Church Of All Saints is a Grade I listed building in the West Suffolk local planning authority area, England. First listed on 19 December 1961. A Medieval Church.

Church Of All Saints

WRENN ID
scarred-jamb-clover
Grade
I
Local Planning Authority
West Suffolk
Country
England
Date first listed
19 December 1961
Type
Church
Period
Medieval
Source
Historic England listing

Description

Church of All Saints, Little Bradley

This is an outstanding example of a very complete mid 11th-century church with some early 12th-century additions but few subsequent changes.
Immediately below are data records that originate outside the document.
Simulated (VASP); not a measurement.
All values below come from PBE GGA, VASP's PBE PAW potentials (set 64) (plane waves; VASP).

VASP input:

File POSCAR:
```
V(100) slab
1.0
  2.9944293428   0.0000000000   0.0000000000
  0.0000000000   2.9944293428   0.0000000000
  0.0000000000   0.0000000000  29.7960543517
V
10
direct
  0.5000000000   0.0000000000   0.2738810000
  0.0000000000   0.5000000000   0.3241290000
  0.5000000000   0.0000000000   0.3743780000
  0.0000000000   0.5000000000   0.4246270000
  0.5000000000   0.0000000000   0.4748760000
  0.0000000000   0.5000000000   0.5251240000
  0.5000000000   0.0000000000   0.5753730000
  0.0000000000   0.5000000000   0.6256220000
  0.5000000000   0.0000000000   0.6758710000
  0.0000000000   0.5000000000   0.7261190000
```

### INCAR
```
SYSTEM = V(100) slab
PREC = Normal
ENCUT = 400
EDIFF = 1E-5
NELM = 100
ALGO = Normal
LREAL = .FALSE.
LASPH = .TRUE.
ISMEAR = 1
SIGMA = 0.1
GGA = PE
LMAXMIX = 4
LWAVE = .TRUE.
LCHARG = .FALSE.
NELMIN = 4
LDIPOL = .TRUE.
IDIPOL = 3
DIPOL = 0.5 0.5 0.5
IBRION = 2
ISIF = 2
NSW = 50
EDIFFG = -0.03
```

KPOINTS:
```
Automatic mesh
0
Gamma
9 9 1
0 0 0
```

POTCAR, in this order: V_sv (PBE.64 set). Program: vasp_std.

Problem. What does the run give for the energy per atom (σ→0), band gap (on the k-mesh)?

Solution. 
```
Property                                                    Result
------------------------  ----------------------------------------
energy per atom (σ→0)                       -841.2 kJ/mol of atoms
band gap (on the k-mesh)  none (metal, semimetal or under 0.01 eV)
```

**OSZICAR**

The church dates mainly to the mid 11th century, with origins in the nave, tower, and western part of the chancel. The eastern part of the chancel is not much later, probably dating to the late 11th or early 12th century. The top of the tower was added or rebuilt in the mid 15th century (probably around 1455), and new windows were also added at that time. The former rood screen and rood stair may be contemporary. There appears to have been additional work in the 16th century, notably the tower door and some windows. The church was restored in the 1870s.

The building is constructed of flint rubble with stone dressings and has a red tiled roof. There is a timber south porch. The plan consists of an aisleless nave with south porch, a round west tower with octagonal top, and a chancel.

The west tower is of two stages. The lower stage is round and dates to the mid to late 11th century. It is probably Anglo-Saxon in origin, but it may have been built soon after the Conquest as it has a slight herringbone pattern in some of the masonry. The tower plinth is slightly different to that of the nave, suggesting that it was an addition. There are small, round-headed windows in the north, west and south faces, heavily renewed. There is no west door. The upper stage, above the nave roofline, is polygonal and was added in the mid 15th century. It has a stepped, embattled parapet and 2-light Perpendicular windows in the cardinal faces.

The short nave is also mid 11th century, and more definitely Anglo-Saxon as it has long-and-short quoins, much renewed, at the corners. There is a blocked north door with long-and-short quoins, with a two-light, square-headed Perpendicular window in the upper part. There is another, larger Perpendicular window further east in the nave north wall. There are two different Perpendicular windows on the south side east of the porch, one of 3 lights with a depressed head, possibly 16th century, the other of two-lights with a hood mould and very similar to that on the north.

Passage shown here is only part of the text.